§ Rule 33 Interrogatories
Rule 33. Interrogatories
(a) Interrogatories to Parties--Availability--Procedures for Use.
(1) Use of Interrogatories. Any party may serve upon any other party written interrogatories to be answered by the party served or, if the party served is a public or private corporation or a partnership or association or governmental agency, by any officer or agent, who shall furnish such information as is available to the party. Interrogatories may, without leave of court, be served upon the plaintiff after commencement of the action and upon any other party with or after service of the summons and complaint upon that party.
(2) Answers to Interrogatories. Each interrogatory shall be answered separately and fully in writing under oath, unless it is objected to, in which event the reasons for objection shall be stated in lieu of an answer. The answers are to be signed by the person making them, and the objections may be signed by the attorney making them. The party upon whom the interrogatories have been served shall serve the original of the answers, and objections if any, within 30 days after the service of the interrogatories. The court may allow a shorter or longer time. The answers shall first set forth each interrogatory asked, followed by the answer or response of the party. The party submitting the interrogatories may move for an order under Rule 37(a) with respect to any objection to or other failure to answer any interrogatory.
(3) Number of Interrogatories. No party shall serve upon any other single party to an action more than forty (40) interrogatories, in which subparts of interrogatories shall count as separate interrogatories, without first obtaining a stipulation of such party to additional interrogatories or obtaining an order of the court upon a showing of good cause granting leave to serve a specific number of additional interrogatories.
(4) Not Filed With Court. The interrogatories and the response thereto shall not be filed with the court. The propounding party shall retain both the original of the interrogatories and the original of the answers with the original proof of service affixed thereto, and the original of the sworn response until one (1) year after final disposition of the action. At that time, both originals may be destroyed, unless the court on motion of any party and for good cause shown orders that the originals be preserved for a longer period.
(5) Notice of Serving. The party serving either an interrogatory or a response thereto, shall file with the court a notice of when the interrogatory or response was served and upon whom.
(b) Scope--Use of Interrogatories at Trial or on Motions.
(1) Interrogatories may relate to any matters which can be inquired into under Rule 26(b), and the answers may be used to the extent permitted by the Idaho Rules of Evidence.
An interrogatory otherwise proper is not necessarily objectionable merely because an answer to the interrogatory involves an opinion or contention that relates to fact or the application of law to fact, but the court may order that such an interrogatory need not be answered until after designated discovery has been completed or until a pre-trial conference or other later time.

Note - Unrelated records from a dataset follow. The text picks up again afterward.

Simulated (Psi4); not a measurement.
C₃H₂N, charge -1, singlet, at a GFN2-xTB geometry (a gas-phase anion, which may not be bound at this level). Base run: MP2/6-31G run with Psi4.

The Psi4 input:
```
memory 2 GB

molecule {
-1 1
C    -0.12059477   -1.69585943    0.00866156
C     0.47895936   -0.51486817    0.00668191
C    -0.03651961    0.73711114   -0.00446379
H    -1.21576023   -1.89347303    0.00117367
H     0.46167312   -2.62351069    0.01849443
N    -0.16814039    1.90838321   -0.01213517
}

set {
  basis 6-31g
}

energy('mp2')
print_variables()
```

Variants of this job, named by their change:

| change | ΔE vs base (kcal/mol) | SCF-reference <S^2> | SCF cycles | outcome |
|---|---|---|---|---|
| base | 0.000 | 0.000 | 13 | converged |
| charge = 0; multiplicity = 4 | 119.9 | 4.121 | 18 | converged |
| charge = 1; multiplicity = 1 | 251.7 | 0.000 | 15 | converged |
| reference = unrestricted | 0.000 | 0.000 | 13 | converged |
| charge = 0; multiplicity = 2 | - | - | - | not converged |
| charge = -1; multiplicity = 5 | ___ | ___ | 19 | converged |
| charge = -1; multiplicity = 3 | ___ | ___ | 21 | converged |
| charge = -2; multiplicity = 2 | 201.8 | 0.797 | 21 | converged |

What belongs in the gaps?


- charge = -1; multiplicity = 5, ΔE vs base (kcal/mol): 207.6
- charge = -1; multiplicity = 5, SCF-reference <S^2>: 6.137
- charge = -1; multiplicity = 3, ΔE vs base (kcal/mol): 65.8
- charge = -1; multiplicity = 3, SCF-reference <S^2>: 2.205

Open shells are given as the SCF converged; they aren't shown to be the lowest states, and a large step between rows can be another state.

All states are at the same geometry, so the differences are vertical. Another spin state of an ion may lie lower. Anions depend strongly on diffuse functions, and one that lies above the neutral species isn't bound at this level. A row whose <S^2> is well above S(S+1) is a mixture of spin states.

(2) If interrogatories and responses thereto are to be used at trial or are to be used either in support of, or in opposition to, a pretrial or post-trial motion, only those portions to be used shall be submitted to the court at the outset of the trial or at the filing of the motion or response thereto insofar as their use can be reasonably anticipated by the party seeking to introduce such evidence. For purposes of this rule, and unless a genuine issue of authenticity is raised a moving party need not produce portions of the original interrogatories and responses thereto, but may rely on the submission of copies of the relevant original interrogatories and responses.
(3) Interrogatories and responses thereto which have been submitted to the court pursuant to this Rule shall be returned to appropriate counsel after final disposition of the case.
(c) Option to produce records.
Where the answer to an interrogatory may be derived or ascertained from the business or other records, including electronically stored information, of the party upon whom the interrogatory has been served or from an examination, audit or inspection of such business or other records, or from a compilation, abstract or summary based thereon, and the burden of deriving or ascertaining the answer is substantially the same for the party serving the interrogatory as for the party served, it is a sufficient answer to such interrogatory to specify the records from which the answer may be derived or ascertained and to afford to the party serving the interrogatory reasonable opportunity to examine, audit or inspect such records and to make copies, compilations, abstracts or summaries.
The rule headings for Idaho Rules of Civil Procedure have been editorially supplied.